- Will the carnage end on Monday is the big question. A lot will depend on whether there is any clarification on LTCG by the FM. Obviously the 31st March deadline is putting pressure on investors to push sales.
- On Friday there was selling from big investors and financiers also sold shares in the stock markets. However, there was no evidence of institutional shift in their approach to Indian equities or any extend of large scale pessimism.
- FIIs were net buyers to the tune of Rs.950 crores while DFIs sold Rs.(-508) crore on Friday. Evidently there was no institutional selling and FIIs were more active on the derivatives side of the market creating hybrids.
- Markets in the US and Europe corrected by 2% on Friday; but these were a reaction to rising bond yields. The SGX is down by around 50 bps and it looks like a level of 10,650 on the Nifty should sustain as a worst-case scenario.
- With the panic almost overdone in the Indian markets, the focus should be on making the shopping lists ready. Focus on quality mid-caps that have corrected sharply in the last few days on margin worries.

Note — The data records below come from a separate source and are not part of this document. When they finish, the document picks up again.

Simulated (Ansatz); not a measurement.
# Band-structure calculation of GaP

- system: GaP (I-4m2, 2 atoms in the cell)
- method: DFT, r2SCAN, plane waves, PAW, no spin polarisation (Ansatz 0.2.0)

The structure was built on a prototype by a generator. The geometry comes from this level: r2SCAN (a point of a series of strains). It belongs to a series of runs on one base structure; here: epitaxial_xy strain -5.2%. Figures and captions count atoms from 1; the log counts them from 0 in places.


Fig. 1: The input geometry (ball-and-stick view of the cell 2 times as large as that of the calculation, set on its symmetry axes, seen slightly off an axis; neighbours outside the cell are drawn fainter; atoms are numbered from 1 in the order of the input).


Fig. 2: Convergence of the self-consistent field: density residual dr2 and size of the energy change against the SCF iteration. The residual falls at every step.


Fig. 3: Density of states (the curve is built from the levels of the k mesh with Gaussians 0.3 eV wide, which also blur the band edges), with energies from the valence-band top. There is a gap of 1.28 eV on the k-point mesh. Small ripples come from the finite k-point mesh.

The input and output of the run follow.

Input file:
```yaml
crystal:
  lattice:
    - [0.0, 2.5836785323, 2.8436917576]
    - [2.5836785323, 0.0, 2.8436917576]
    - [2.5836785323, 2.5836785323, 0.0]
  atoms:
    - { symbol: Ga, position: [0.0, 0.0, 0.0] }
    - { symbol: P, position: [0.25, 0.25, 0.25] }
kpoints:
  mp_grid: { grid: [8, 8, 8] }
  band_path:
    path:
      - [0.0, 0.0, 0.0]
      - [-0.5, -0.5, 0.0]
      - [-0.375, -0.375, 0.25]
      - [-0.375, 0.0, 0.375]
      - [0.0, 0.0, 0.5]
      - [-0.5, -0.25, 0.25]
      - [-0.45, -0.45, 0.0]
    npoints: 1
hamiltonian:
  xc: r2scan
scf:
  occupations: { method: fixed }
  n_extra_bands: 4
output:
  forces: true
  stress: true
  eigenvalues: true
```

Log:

- The one focus area should be on playing quality names in the market. Our top picks will be stocks like L&T, HDFC Bank and Hindustan Unilever, which are really unlikely to be impacted by the LTCG or any kind of margin panic.
- The second theme to focus on will be the big budget stories like rural spending and defence opportunities. One can look at stocks like Bharat Forge, M&M which are a kind of interplay on both these factors. It is actually time to be selective.
- Ideally, investors should wait for the markets to stabilize but intuitively we are closer to buying point than to the selling point.